Lantos Award to Hotel Rwanda's Paul Rusesabagina condemned
A Rwandan genocide survivors' group has criticised the awarding of a US human rights prize to a Rwandan hotelier who sheltered people during the genocide.
Paul Rusesabagina, who inspired the Hollywood film Hotel Rwanda, was given the prize by the Lantos Foundation for Human Rights and Justice.
But Ibuka said “he exaggerated his own role in helping his hotel refugees escape the 100-day slaughter in 1994.”
Ibuka, and other genocide survivor groups, have also accused Mr Rusesabagina of having links with Rwandan Hutu militants based in DR Congo - and a prosecutor has alleged he sent money to commanders there.
Mr Rusesabagina now lives in exile and is a fierce critic of the government.
Ibuka is close to President Paul Kagame, whose forces ended the killing of some 800,000 Tutsis and moderate Hutus when they captured the capital, Kigali.
Proxies
The 2004 film Hotel Rwanda told the story of how Mr Rusesabagina, a middle-class Hutu married to a Tutsi, used his influence - and bribes - to convince military officials to secure a safe escape for the estimated 1,200 people who sought shelter at the Mille Collines Hotel in Kigali.

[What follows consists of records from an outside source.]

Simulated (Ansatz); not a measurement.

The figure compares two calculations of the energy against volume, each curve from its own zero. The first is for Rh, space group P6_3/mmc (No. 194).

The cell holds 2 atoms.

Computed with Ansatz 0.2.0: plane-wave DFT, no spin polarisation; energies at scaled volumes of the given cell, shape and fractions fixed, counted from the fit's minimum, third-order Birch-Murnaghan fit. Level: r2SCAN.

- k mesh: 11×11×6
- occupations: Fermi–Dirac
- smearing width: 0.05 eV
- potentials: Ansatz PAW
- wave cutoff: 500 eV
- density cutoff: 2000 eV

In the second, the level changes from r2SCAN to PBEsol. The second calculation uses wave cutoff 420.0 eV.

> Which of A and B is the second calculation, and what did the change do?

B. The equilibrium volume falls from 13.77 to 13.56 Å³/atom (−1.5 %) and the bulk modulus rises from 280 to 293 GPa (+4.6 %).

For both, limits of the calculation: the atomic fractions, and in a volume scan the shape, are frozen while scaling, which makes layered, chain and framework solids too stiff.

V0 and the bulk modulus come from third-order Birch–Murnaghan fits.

According to the executive secretary of Ibuka Janvier Forongo "Our problem is what they're doing, it's because of that film Hotel Rwanda - that is not a true story, he was charging them money for those who survived in that hotel".
Katrina Lantos Swett, president of the Lantos Foundation, said “the former hotel manager was also given the award for his continued courage in speaking out about political oppression in Rwanda, the lack of democracy, the squelching of the free press, imprisonment of political opponents, these are causes of concern and it takes courage to speak out when there is a government in Rwanda that really does not brook criticism well”.
Mr Rusesabagina told newsmen that such accusations were an attempt to divert the international community's attention from the real problem in Rwanda, such as its repression of the opposition.
Previous winners of the Lantos prize include Tibetan spiritual leader the Dalai Lama and holocaust survivor Ellie Wiesel.